Paranormal 'Hot spots' and their influence on investigations

11th July 2018. Reading Time: 7 minutes Stuff paranormal investigators need to know, General, Paranormal Investigation. 1605 page views. 1 comments.

When investigating a property or location, an investigator usually asks for the 'Hot Spots'. Why is activity focused to one particular area and does this information influence the way we conduct our investigations? More to the point, should it?

It is a scene typical of a paranormal reality show. We are all guilty of it, I know I certainly am. You are talking with the owner or representative of a property or location and there are a few questions that are typically asked. One of these being "Where are the hot spots?". When we ask about the 'hot spots' we are not referring to the temperature of the room (although I do always make a point to find out where the heater is because you know it gets pretty cold in Winter). When a paranormal investigator refers to a 'hot spot' it is them asking to be shown the areas where paranormal activity is most likely to occur based on people's experiences.

Is paranormal activity confined to certain areas of a location?

The answer to this like many questions within the paranormal is simply we don't know for sure. There does always seem to be a certain room in a location that is the 'most intense' or the 'most haunted room' in the location. I will admit in many investigations I have done, there are certain rooms or areas that seem to have more going on. If I was to use Black Rock House as an example, I can tell you of the two most active areas and the two areas where pretty much nothing happens at all. Why this is I don't know. Is it that a spirit stays in a certain area or room because it is somehow significant to them? Is it because they can't leave an area? If it is residual energy is it because that is where that energy is focused?

From a skeptical point of view, there could also be some other factors as to why a person believes a certain area is more active than others. Of course, we need to consider wiring etc. Is there a certain room where there might be some old wiring behind the wall and it causes people to feel dizzy, sick or ill and mistaking this to be paranormal? Are there some rooms that naturally feel a lot colder than other rooms? When a person notices that a room temperature is a lot colder than others they may already feel like it is caused by something paranormal. Maybe a room is a lot darker than others or there are trees nearby a certain window casting shadows. Sometimes just the way a room is decorated can make it feel 'creepy'.

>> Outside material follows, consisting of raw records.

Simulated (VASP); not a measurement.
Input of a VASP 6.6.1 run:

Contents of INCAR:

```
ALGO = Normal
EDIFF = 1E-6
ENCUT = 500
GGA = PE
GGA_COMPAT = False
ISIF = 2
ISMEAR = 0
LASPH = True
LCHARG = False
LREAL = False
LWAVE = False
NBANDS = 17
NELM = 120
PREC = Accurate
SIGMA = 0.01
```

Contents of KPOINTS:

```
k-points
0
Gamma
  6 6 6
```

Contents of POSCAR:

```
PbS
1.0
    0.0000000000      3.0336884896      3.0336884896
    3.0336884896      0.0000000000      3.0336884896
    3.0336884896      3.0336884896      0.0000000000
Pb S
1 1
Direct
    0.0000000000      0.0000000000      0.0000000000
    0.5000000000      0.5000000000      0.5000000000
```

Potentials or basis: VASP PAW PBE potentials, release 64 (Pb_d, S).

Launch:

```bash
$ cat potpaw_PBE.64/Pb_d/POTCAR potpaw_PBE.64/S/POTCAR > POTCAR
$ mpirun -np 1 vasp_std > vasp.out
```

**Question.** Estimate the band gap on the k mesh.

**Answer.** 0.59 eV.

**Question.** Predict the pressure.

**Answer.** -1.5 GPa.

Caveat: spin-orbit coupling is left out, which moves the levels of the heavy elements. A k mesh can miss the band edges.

Then there is the power of suggestion. If for example, you are attending a ghost tour or a public paranormal investigation, quite often you will be told "this is one of the most active areas" or "this is the most haunted room in this house". While they are saying so from experiences, they have also planted the idea into your head that you are in the most active room of the house. It is very possible that nothing will happen during your time in there, however, it is also likely that every sound, shadow, or feeling could be misinterpreted as being paranormal simply because you are in 'the most haunted room' of the house. Maybe it is a location you are investigating you have been looking forward to. You have heard all the stories and you are finally getting a chance to experience them for yourself. The expectation is there, and it can influence how you interpret things during the night.

Should we be asking about 'hot spots' before an investigation?

The power of suggestion is one of the biggest enemies of a paranormal investigator. We are aware of it, but we are never completely immune to it, (no matter how much we think we are). We know how easily an idea can be planted into our minds. The concepts of 'Hot Spots' are no different. If we are doing a proper paranormal investigation with the intent to collect as much data as possible, should we be asking for the hot spots?

My answer in short would be no. The location should be swept properly in its entirely with no bias. If you know in advance that a certain area has the most activity, it is possible that you may unknowingly neglect other areas or not pay as much attention as you should to these areas as you are concentrating on the traditionally more active areas. Perhaps, in the same way, I deal with the idea of researching a location beforehand, maybe the information is best left to only one person on the team. That way at the end of the night, they can potentially validate some of the night's experiences by telling you at the end where the 'hot spots' of a location are and the investigation is not influenced by suggestion.

Sometimes a location is so popular that you automatically know this information before you go in and you can't avoid it. With most locations, it is inevitable these days and we all know on our bucket list locations what the accounts, stories and supposed 'hot spots' are. It is important when we investigate to make sure that we give equal attention to the other areas in the location as well. Just because it isn't documented to be a 'hot spot' doesn't mean that you can't collect the data. You might actually end up being pleasantly surprised.

Is the area really a 'hot spot' of activity, or do we just think it is?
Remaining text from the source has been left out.